Bradford becomes the fourth quarterback in the last seven years to win the offensive award. That’s an incredible run of talent behind center considering that in the first 47 years of the award, zero quarterbacks were honored.

Bradford had one of the best seasons statistically by a rookie quarterback in NFL history, finishing the season with the most completions (354) and attempts (590), second in passing yards (3,512) and tied for fifth in passing touchdowns (18).

Ndamukong Suh
Ndamukong Suh, the only rookie elected to the All-Pro team, is the first Defensive Rookie of the Year who was also the first defensive player drafted since Julius Peppers in 2002, and is also the first non-linebacker since Peppers to win the award. The last Lion to win Rookie of the Year was Al Baker in 1978.

Suh dominated the line of scrimmage, finishing with 10 sacks, the most by a defensive tackle this season, and tied for the second-most by a rookie defensive tackle since sacks became official in 1982.
With the NFC West title up for grabs, the St. Louis Rams and Seattle Seahawks didn’t exactly light up the scoreboard Sunday Night. In fact, the 22 combined points are the fewest in Rams/Seahawks history breaking a record the two teams set earlier this season (23). Despite the anemic offenses (or stout defenses depending on how you look at it) the Seahawks were able to make history in the final game of the 2010 NFL regular season. In defeating the Rams, the Seahawks became the first team in NFL history to win a division title with a sub-.500 record (7-9).

It's the club's seventh division title and first since 2007. Coach Pete Carroll returns to the NFL playoffs for the first time since leading the New England Patriots there in 1998 and becomes the 27th coach in NFL history to lead two different teams to the playoffs.

Despite entering Sunday with the worst running game in the NFL (85.5 Rush YPG) the Seahawks broke free for 141 yards (Seattle’s third-most this season). Much of the ground attack was handled by running back Marshawn Lynch who netted all 75 of his rush yards and three of his four first downs in the second half. All but one of those yards came on attempts to the right side, his highest single-game total to the right over the last three seasons.

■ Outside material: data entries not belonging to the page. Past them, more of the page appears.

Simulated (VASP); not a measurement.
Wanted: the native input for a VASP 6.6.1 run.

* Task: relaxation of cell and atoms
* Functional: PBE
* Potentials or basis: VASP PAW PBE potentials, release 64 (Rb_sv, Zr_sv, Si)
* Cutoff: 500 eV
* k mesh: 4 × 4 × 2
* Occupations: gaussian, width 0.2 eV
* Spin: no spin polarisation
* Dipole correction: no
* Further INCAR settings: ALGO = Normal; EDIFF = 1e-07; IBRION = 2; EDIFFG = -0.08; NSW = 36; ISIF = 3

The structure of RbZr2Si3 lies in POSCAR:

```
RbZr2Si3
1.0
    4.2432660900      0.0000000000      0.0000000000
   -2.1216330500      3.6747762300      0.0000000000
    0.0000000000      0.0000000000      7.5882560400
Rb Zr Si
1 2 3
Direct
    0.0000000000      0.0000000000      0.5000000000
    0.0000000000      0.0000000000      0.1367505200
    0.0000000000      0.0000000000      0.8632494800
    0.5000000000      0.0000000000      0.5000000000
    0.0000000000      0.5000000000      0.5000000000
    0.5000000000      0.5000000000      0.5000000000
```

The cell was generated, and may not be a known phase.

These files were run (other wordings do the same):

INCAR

The other offensive story for the Seahawks was backup quarterback Charlie Whitehurst, making his second career NFL start. Whitehurst connected with wide receiver Ruvell Martin on a 61-yard pass play during the opening drive that set up the game's only touchdown (Mike Williams four-yard reception). Whitehurst wasn’t asked to do much more as 23 of his 36 passes were thrown to targets within five yards of the line of scrimmage (63.8 pct). To put that in context, starter Matt Hasselbeck had thrown only 46.8 percent of his passes five yards or fewer this season.

Sunday’s game for Whitehurst’s quarterback counterpart, Sam Bradford, was filled with highs and lows. Of Bradford’s 36 pass attempts, 33 were less than 20 yards downfield, and when the rookie did throw the deep ball, he once again struggled. On the season, Bradford connected on just 33.8 percent of his attempts of at least 15 yards, which is well below the NFL average of 41.4 percent. Things were no different against the Seahawks as Bradford went 0-7.

Some good news is that Bradford’s 36 pass attempts gave him 590 on the season, most in NFL history by a rookie. He also finished with 3,512 pass yards on the season, second-most in NFL history by a rookie behind Peyton Manning’s record of 3,739 yards.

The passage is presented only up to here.